Re: [PATCH 1/3] net: ethernet: ti: cpdma: fix lockup in cpdma_ctlr_destroy()

From: Grygorii Strashko
Date: Thu Jul 28 2016 - 05:45:07 EST


On 07/26/2016 11:54 PM, ivan.khoronzhuk wrote:
>
>
> On 26.07.16 19:02, Grygorii Strashko wrote:
>> On 07/23/2016 09:24 AM, Ivan Khoronzhuk wrote:
>>>
>>>
>>> On 22.07.16 16:58, Grygorii Strashko wrote:
>>>> Fix deadlock in cpdma_ctlr_destroy() which is triggered now on
>>>> cpsw module removal:
>>>> cpsw_remove()
>>>> - cpdma_ctlr_destroy()
>>>> - spin_lock_irqsave(&ctlr->lock, flags)
>>>> - cpdma_ctlr_stop()
>>>> - spin_lock_irqsave(&ctlr->lock, flags); <- deadlock
>>>> - cpdma_chan_destroy()
>>>> - spin_lock_irqsave(&ctlr->lock, flags); <- deadlock
>>>>
>>>> The issue has not been observed before because CPDMA channels have
>>>> been destroyed manually by CPSW until commit d941ebe88a41 ("net:
>>>> ethernet: ti: cpsw: use destroy ctlr to destroy channels") was merged.
>>>>
>>>> Signed-off-by: Grygorii Strashko <grygorii.strashko@xxxxxx>
>>>> ---
>>>> drivers/net/ethernet/ti/davinci_cpdma.c | 2 --
>>>> 1 file changed, 2 deletions(-)
>>>>
>>>> diff --git a/drivers/net/ethernet/ti/davinci_cpdma.c
>>>> b/drivers/net/ethernet/ti/davinci_cpdma.c
>>>> index a68652a..89242e9 100644
>>>> --- a/drivers/net/ethernet/ti/davinci_cpdma.c
>>>> +++ b/drivers/net/ethernet/ti/davinci_cpdma.c
>>>> @@ -436,7 +436,6 @@ int cpdma_ctlr_destroy(struct cpdma_ctlr *ctlr)
>>>> if (!ctlr)
>>>> return -EINVAL;
>>>>
>>>> - spin_lock_irqsave(&ctlr->lock, flags);
>>> Should ctlr->state be checked under lock?
>>> Seems like here should be used unlocked static versions of
>>> cpdma_ctlr_stop() and cpdma_chan_destroy() instead.
>>
>> As per my understanding it's not expected the ctlr->state will be
>> changed at this
>> moment as all net devices has been unregistered already.
> Seems yes, the race can be only in case of incorrect usage, stop while
> destroy,
> destroy while start...etc..all they are mostly unreal use-cases, you are
> right,
> but such check w/o lock always under eyes control, that always makes you
> think
> that smth wrong.
>
>>
>>>
>>>> if (ctlr->state != CPDMA_STATE_IDLE)
>>
>> May be I can move above check in cpdma_ctlr_stop() instead.
>> What do you think?
> Yes, it be more clear.
> I was thinking about lock deletion also, as under this destroy function the
> ctlr destroys it's resources one by one, ok, the channels are destroyed
> under lock,
> but pool ....(it's good that it's destroyed after channels). I see that
> it should never
> happen, but ctrl is external structure, who knows as it can be used
> while destroying.
> That was my paranoiac point, so don't pay a lot attention to it. In case
> of normal usage,
> as it's currently is and should be, the lock can be removed.

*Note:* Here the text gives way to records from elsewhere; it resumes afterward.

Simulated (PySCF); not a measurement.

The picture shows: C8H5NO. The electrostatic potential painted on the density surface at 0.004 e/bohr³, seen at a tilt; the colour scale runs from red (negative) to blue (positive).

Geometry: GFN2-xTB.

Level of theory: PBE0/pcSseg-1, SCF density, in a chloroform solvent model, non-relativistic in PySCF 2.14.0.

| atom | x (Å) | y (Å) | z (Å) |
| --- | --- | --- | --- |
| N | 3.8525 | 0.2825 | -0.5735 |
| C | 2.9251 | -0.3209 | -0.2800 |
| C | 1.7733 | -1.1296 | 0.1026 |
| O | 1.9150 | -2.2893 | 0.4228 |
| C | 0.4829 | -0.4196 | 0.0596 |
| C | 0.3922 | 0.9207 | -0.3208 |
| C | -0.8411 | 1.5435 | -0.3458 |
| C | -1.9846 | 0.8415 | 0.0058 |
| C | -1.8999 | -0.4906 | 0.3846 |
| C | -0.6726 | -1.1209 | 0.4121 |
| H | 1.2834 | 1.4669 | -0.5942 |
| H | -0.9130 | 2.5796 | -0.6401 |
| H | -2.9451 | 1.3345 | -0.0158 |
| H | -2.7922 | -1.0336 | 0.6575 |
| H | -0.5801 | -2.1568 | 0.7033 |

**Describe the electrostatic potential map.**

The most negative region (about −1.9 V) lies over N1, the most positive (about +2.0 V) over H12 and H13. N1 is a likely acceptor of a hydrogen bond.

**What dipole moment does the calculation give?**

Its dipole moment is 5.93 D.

I'm going to keep it as is after some thinking and code checking -
I don't see any reasons for races here and I can't simply move this check in cpdma_ctlr_stop()
as it might break ndo_open failure handling (and this is not smth. I'd like to fix within this series).

I'll resend v2 with build issue fixed and with fix for new issue I've found.
>
>>
>>>> cpdma_ctlr_stop(ctlr);
>>>>
>>>> @@ -444,7 +443,6 @@ int cpdma_ctlr_destroy(struct cpdma_ctlr *ctlr)
>>>> cpdma_chan_destroy(ctlr->channels[i]);
>>>>
>>>> cpdma_desc_pool_destroy(ctlr->pool);
>>>> - spin_unlock_irqrestore(&ctlr->lock, flags);
>>>> return ret;
>>>> }
>>>> EXPORT_SYMBOL_GPL(cpdma_ctlr_destroy);
>>>>
>>>
>>
>>


--
regards,
-grygorii